SOUNDS OF SEISMOLOGY:
Geodynamics, plate motion and mantle convection


Earthquakes are tiny discrete events in the slow and vast dynamics of plate tectonics and mantle convection. However, to us, earthquakes are huge events, far more powerful than anything humans could create. In this section, we progress from the global scale downward. Earthquakes occur as plates move past each other. Over millions of years, these motions are smooth, but over the short geologic time scales (of our lifetimes), the movements are rough, jerky and violent. These two movies illustrate plate motion and mantle convection. The coupling between the two is here left to your imagination (but is one of the Big Questions in earth science).

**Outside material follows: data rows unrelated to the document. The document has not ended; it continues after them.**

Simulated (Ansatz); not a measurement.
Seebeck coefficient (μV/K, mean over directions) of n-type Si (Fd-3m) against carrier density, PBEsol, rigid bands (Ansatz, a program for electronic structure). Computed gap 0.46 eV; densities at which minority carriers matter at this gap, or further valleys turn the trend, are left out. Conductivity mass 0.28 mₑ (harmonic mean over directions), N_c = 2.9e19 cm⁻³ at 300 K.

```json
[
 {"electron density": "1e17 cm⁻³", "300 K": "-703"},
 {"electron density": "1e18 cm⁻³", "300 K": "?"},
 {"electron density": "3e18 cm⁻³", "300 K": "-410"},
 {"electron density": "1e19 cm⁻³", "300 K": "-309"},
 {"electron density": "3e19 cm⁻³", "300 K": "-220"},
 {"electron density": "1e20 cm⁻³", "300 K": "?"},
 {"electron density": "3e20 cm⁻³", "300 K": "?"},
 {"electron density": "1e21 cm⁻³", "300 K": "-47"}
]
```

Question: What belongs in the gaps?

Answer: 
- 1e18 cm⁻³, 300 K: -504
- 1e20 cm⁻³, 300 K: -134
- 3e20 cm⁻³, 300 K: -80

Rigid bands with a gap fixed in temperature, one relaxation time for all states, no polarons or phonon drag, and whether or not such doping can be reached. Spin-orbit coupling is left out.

This movie is part of an extraordinary long-term effort by Chris Scotese, to assemble geologic data that constraints plate motions, positions and timing through earth history. This particular movie represents the last 750 million years of plate motions, supercontinent breakup and assembly: http://www.scotese.com/

(reload page to play this movie again-- it is an animated gif)
And the mantle convects (similar to boiling), but very slowly. The following movie shows the upwelling plumes (in black) and sinking cold slabs (in white) that drive plate motions. The movie duration represents several hundred million years of mantle convection (from Dave Yuen's group at the University of Minnesota):
http://marina.geo.umn.edu/




One of the central observations that lead to plate tectonic theory is that most earthquakes occur on plate boundaries, as shown here for Central and North America:

http://svs.gsfc.nasa.gov/vis/a000000/a000100/a000155/



When we zoom in on the San Andreas Fault in California, we can see that these boundaries are defined on the surface by networks of faults that extend, oh, about 10-20 km deep into the crust, and then give way to more ductile faults and shear zones. Much research is focused on the nature of these transitions and how they interact in space and time.